Situational judgment tests (SJTs) have been in use since the 1920. They have become increasingly popular in personnel selection during the last two decades. Several characteristics of the SJT have caused its revival.
First, the SJT has a comparably high predictive validity to the cognitive ability test. McDaniel, Morgeson, Bruhn Finnegan, Campion, and Braverman (2001) conducted a meta-analysis – a statistical integration and summary of a series of separate studies – and showed a mean corrected predictive validity of .34. Furthermore, McDaniel et al. (2007) meta-analytically showed that SJTs are able to predict job performance over and above a composite of cognitive ability tests and personality questionnaires. They therefore suggest that SJTs are capturing a unique aspect of job performance that is not captured by other more traditional constructs such as cognitive tests and personality questionnaires.
Second, SJTs have less adverse impact against ethnic minority groups than more traditionally used cognitive ability tests. Although SJTs show a wide variety in score differences between ethnic groups, in almost all cases these differences are smaller that the score differences between ethnic groups typically reported for cognitive ability tests (Sackett & Wilk, 1994). In a meta-analysis in the United States, Nguyen, McDaniel, and Whetzel (2005) showed that score differences on SJTs between Blacks and Whites were around .38 standard deviation (SD) favoring Whites. This score difference is smaller than on most cognitive ability tests.
Third, the face validity of the typical SJT, that is whether the SJT looks like it is measuring something relevant to the job, can also be an important benefit, especially for selection procedures. SJTs therefore seem to be acceptable by applicants and may even offer the benefit of providing realistic job previews, that is a realistic view of what the job will look like (Weekley & Ployhart, 2006).
Finally, new technology has made the development of SJTs based on video material possible. A video-based SJT appears to have several advantages compared to the paper-and-pencil SJT, such as a higher validity in predicting job performance (Lievens & Sackett, 2006), less adverse impact, and a higher realism of the test leading to more reliable reactions by applicants (Chan & Schmitt, 1997; Richman-Hirsch, Olson-Buchanan, & Drasgow, 2000).

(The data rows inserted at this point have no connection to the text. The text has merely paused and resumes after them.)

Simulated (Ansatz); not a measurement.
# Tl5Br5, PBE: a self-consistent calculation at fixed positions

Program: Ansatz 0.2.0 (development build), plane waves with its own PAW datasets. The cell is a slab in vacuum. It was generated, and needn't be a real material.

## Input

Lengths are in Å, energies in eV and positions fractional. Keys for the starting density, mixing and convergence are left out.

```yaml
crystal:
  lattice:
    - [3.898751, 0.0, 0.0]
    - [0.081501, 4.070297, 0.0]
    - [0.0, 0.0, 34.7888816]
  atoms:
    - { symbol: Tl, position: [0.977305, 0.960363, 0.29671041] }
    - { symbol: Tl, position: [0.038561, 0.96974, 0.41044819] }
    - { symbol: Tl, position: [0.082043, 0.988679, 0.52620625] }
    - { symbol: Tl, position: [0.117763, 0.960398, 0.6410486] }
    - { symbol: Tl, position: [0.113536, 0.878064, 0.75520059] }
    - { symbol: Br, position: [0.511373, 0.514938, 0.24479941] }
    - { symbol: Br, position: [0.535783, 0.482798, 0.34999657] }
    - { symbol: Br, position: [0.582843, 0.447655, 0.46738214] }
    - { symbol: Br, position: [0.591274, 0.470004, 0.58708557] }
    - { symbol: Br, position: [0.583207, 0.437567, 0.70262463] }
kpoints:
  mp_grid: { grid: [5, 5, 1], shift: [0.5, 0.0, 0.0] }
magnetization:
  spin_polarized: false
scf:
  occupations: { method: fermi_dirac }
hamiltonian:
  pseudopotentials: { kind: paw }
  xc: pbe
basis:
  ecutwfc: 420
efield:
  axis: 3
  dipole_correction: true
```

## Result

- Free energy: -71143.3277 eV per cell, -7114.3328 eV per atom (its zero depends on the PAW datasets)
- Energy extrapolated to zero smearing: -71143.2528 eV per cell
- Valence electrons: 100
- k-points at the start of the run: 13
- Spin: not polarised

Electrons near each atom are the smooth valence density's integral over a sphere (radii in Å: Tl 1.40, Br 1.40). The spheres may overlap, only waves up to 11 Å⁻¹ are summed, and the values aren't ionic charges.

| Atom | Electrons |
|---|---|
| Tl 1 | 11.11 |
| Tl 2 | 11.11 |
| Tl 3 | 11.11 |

Even though SJTs have a series of advantages, important questions still persist. A critical issue is the fact that it sometimes is unclear which underlying constructs SJTs are actually measuring, if any at all, and the difficulty of developing a SJT to measure one specific construct.
In the research literature, a substantial debate exists concerning what SJTs actually measure. Broadly, two movements can be distinguished. On the one hand, there is the viewpoint that there is one single construct, namely job knowledge, which is measured by situational judgment tests (Schmidt & Hunter, 1993). On the other hand, there is a group of researchers who argue that SJTs are nothing else but measurement methods (Chan & Schmitt, 1997; McDaniel et al., 2001; McDaniel & Nguyen, 2001; McDaniel & Whetzel, 2005; Weekley & Jones, 1999). This latter view implies that, similar to other measurement methods such as the employment interview, SJTs can be built to measure any of a variety of constructs. For example, to assess conscientiousness, one could build a SJT where conscientiousness is the major determinant of individual differences in item responding. Yet, these researchers also argue that there are limits to what constructs a SJT can or cannot measure. Summarizing the empirical literature, McDaniel and Nguyen (2001) and McDaniel et al. (2001) showed that SJTs are not unidimensional construct tests, but should be considered as a measurement method capable of measuring a series of constructs. According to these authors, empirical evidence indicates that the constructs measured by SJTs can be one of the following: cognitive ability or g, conscientiousness, agreeableness, and emotional stability. However, other researchers (e.g., Becker, 2005; De Meijer, Born, Van Zielst & Van der Molen, in press) recently have argued that SJTs can also be built to measure other constructs, for instance integrity.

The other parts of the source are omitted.